On June 22, 2006, pursuant to Federal Rule of Civil Procedure 37(d), Defendants moved for sanctions against Plaintiffs for failure to appear at their depositions on April 25, 2006. The rule states, in pertinent part:

If a party . . . fails (1) to appear before the officer who is to take the deposition, after being served with proper notice, . . . the court in which the action is pending on motion may make such orders in regard to the failure as are just . . . In lieu of any order, or in addition thereto, the court shall require the party failing to act or the attorney advising that party or both to pay the reasonable expenses, including attorney's fees, caused by the failure unless the court finds that the failure was substantially justified or that other circumstances make an award of expenses unjust.
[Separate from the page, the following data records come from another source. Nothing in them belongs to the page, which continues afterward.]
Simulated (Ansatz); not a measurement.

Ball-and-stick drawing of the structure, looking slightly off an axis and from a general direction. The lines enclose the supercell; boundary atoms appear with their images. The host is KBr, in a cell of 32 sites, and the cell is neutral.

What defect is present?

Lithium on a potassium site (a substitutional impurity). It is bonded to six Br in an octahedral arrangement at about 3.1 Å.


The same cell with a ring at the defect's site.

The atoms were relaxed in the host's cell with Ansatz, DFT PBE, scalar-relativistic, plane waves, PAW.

Fed. R. Civ. P. 37(d) (emphasis added). Defendants request either that they be awarded $962.83 in attorney fees and costs and an order requiring Plaintiffs to appear for their depositions or, in the alternative, that the Court dismiss Plaintiffs' action with prejudice. Because Plaintiffs have failed to show that their failure to appear at the depositions was substantially justified, and because no circumstances exist that would make an award of expenses unjust, the Court grants Defendants' motion in part.

Plaintiffs waited nearly three months to respond to Defendants' motion for sanctions. On September 19, 2006, Plaintiffs filed several exhibits related to the depositions but no accompanying memorandum. The following day, Defendants moved to strike the exhibits, noting that they were not timely filed and contained no memorandum in support as required by S.D. Ohio Civ. R. 7.2(a)(1). The Court agrees that the exhibits were improperly filed and orders Document 50 stricken from the record.

On September 21, 2006, Plaintiffs requested leave to file a response instanter. Their attorney stated his failure to respond sooner had been an oversight. His father had been in poor health and had then passed away, and he had been busy moving his mother from Florida to Ohio. He admitted that this was no excuse, but claimed that Defendants would not be prejudiced by the delay. Defendants objected to Plaintiffs' request, noting that during this same time period, Plaintiffs' counsel had found time to file several other documents, including his own motion for summary judgment. Because the Court prefers to rule on the merits of Defendants' motion, the Court will give Plaintiffs' counsel the benefit of the doubt and grant his motion for leave to file a memorandum in opposition to the motion for sanctions instanter.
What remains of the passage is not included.